That’s right, Bazaar (or bzr) is awesome. Sure, git is awesome too, and so is mercurial, but I have found myself loving bzr. I’m not going to attack other DRCS tools, I just want to extol the awesomeness that is bzr.

1) Bzr is Python-Tastic! - As a python hacker, being able to utilize a robust API and plugin system is a cool plus, this also generates lots of powerful and complete plugins, which leads me to the next point.
2) Bzr has a ton of plugins! - Plugins like bzr-avahi (allows the discovery of branches on a local network, great for sprints/hackfests), bzr-svn (makes working with upstream repositories easy as pie!), quilt and gtk tools.
3) Bzr works on Windows - Yeah, I’m not a huge fan of accommodating Windows users, but it makes collaboration easier, I don’t have to make my roommate boot into Ubuntu to lend a hand with some CSS bugs.
4) Bzr is easy to share - The ability to push branches to some central repo is a big component of distributed development. While patches work in some cases, most of the time, having access to a branch makes the whole system work better. Both Git and Hg require a bit of work to set up a new repo and push a branch, bzr supports a ton of protocols and can create the target directory/repo with one command. Sharing is easy!
5) Bzr is fast - Maybe others are faster, maybe it could be a million times faster, I dunno. What I do know is the only thing I seem to wait on is my net connection… I realize that many people need more than that. So here you go. http://bazaar-vcs.org/Benchmarks
6) Bzr is small - In my development model (a shared repo with branches inside of it) bzr is compact and aware of disk space, without repositories it might be huge, I dunno.
7) Bzr is clear about whats happening - I can follow what Bzr is trying to do with my code. A branch is a new directory, and I can always see my code. Not only is this comforting/reassuring, but I often utilize IDE’s like Wing, Eclipse, or Monodevelop when working on code, and while they can handle other systems, directories for branches translates to every editor and works well. 8) Bzr is reliable - A massive suite of unit-tests and a commitment to their excellence offers some comfort that I won’t be left holding half of my code in one hand and an ugly binary blob in the other.

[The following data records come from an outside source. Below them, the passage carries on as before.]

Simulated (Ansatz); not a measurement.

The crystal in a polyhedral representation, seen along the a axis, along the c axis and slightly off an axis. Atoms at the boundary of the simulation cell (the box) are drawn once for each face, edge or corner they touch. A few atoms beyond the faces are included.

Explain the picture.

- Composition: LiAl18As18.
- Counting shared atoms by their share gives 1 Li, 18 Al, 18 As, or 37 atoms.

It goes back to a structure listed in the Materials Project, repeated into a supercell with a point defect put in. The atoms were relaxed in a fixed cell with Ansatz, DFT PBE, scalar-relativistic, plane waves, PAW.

9) Most of all, its a feeling. Its hard to explain, but I don’t notice bzr. Its just there, and I just have my code. I rarely take notice of it, and don’t focus on it. I spend 99% of my time coding and every 30 min I enter a terminal for a few seconds to do all my DRCS stuff. Maybe its why people who use Bzr aren’t very vocal about it. Its not a revolution in revision control, and I don’t do a million cool things in it. I just write code, and bzr is there, doing whatever it does.